Independent Broker Dealer Consortium

New Education Requirements on the Horizon for Broker Dealers and (Maybe) Investment Advisers

FINRA is seeking input on proposed changes to the Securities Industry Continuing Education Program (“CE Program”) just as the SEC is considering responses to its request for comments on whether investment advisers should be subject to similar obligations. Here are the latest developments.


FINRA requested comment from member firms and other interested parties on enhancements to the CE Program proposed by the Securities Industry/Regulatory Council on Continuing Education (“CE Council”). The CE Council, made up of representatives of the securities industry (including SROs like FINRA), develops uniform continuing education requirements for more than 600,000 securities professionals to ensure they “have the knowledge and skills necessary to help investors and promote the integrity of the U.S. capital markets.” In issuing their proposed enhancements, the CE Council described the “increasing complexity of products and services offered through the U.S. financial markets” and the consequent need to provide timely, effective training to registered persons


The CE program is made up of a Regulatory Element and a Firm Element. The Regulatory Element is intended to address new rules and industry standards to “educat[e] registered persons on significant regulatory issues facing the industry.” Proposed enhancements to the Regulatory Element include (i) narrowing the program by creating “targeted learning units” that are more relevant to the registrations held by individuals. The Council is also proposing to make the Regulatory element more timely by (ii) making it an annual requirement rather than every three years (after the second anniversary of an initial registration). Finally, the Council suggests that there are additional efficiencies to be gained by (iii) improving the functional aspects of element systems (notably, the Central Registration Depositary “CRD” and “Financial Professional Gateway”) and by (iv) coordinating the modular approach for the Regulatory Element with the requirements of the Firm Element.

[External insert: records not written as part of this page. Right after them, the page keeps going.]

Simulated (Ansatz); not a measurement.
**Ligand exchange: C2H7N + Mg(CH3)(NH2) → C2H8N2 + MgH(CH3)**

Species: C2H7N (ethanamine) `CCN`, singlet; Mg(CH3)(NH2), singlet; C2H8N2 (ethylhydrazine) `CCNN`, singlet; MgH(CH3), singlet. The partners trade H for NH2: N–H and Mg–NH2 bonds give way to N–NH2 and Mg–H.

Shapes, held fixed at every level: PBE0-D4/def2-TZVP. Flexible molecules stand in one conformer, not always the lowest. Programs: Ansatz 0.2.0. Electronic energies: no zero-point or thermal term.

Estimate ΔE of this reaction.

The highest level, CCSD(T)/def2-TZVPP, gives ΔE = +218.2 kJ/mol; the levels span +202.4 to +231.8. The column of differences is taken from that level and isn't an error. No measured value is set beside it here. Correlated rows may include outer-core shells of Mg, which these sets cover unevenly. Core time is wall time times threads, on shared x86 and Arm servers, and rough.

The Firm Element program addresses “products, services and strategies offered by the firm as well as firm policies and industry trends.” The CE Council proposed fewer Firm Element enhancements, but asked for more feedback. Specifically, the Council asked for information (i) on the value of the current guidance it provides to help firms meet their obligations; (ii) on current firm education practices (including those containing content outside the CE Program like AML training); (iii) on redundancies or “opportunities for reciprocity with other securities or related credential programs;” and (iv) on how firms develop or acquire the content to meet Firm Element requirements. FINRA reminded its members that should the CE Council recommend program changes, FINRA would issue the requisite Notice with the specific details and any related rule changes. Comments on the CE Councils questions are due by November 5, 2018.


As part of the SEC Best Interest Rule proposal, (at page 28; see also the latest Bates article on NASAA reaction to the proposal,) the SEC requested comment as to “whether there should be federal licensing and continuing education requirements for personnel of SEC-registered investment advisers.” Though there is general appreciation for the importance of continuing education for investment advisers, two significant groups reacted strongly against the proposed federal mandate.

In a comment submitted by the Investment Adviser Association, President and CEO Karen Barr said that “federal licensing and continuing education requirements are unnecessary and inappropriate.”

She stated: “the Commission’s request fails to appreciate that all adviser personnel are subject to a range of compliance requirements and already receive training on the laws, regulations, and fiduciary obligations applicable to advisers.” President Barr went on to remind the Commissioners that “states license and impose examination or competency requirements on investment adviser representatives.” She also questioned (i) “the Commission’s legal authority to adopt licensing requirements for personnel of investment advisory firms”; and (ii) whether the Commission has “the infrastructure or resources to administer such a program,” strenuously opposing “the Commission turning to FINRA to administer the program.”

Similarly, in his comment letter, NASAA President and Director of Alabama Securities Commission, Joseph Borg stated: “State securities administrators license these individuals; the SEC does not…The SEC already regulates thousands of broker-dealers and investment advisers. It should not stretch its limited resources even further by taking on direct regulatory responsibility for hundreds of thousands of investment adviser representatives. Rather, state securities regulators should continue performing this function. NASAA and its members have developed robust rules and processes (including a testing regime) to oversee investment adviser representatives.”


Efforts to address the increasing complexity of products and services in the financial marketplace through more concentrated and focused continuing education are laudable. Bates has written extensively of the many evolving challenges facing the industry that require real understanding and a continuous updating of expertise. The CE Council and FINRA are asking important questions that are reasonably intended to keep practitioners current in a fast-changing environment. The SEC inquiries, and the consequent reaction by the IAA and NASAA, remind us that the efforts to streamline and enhance the CE program are taking place in the midst of a broader debate on the appropriate regulation of broker-dealers and investment advisers. By the time a proposed rule change is ready, we may know whether the SEC will continue to pursue federal licensure and continuing education for investment advisers. Bates will continue to keep you up-to-date on developments.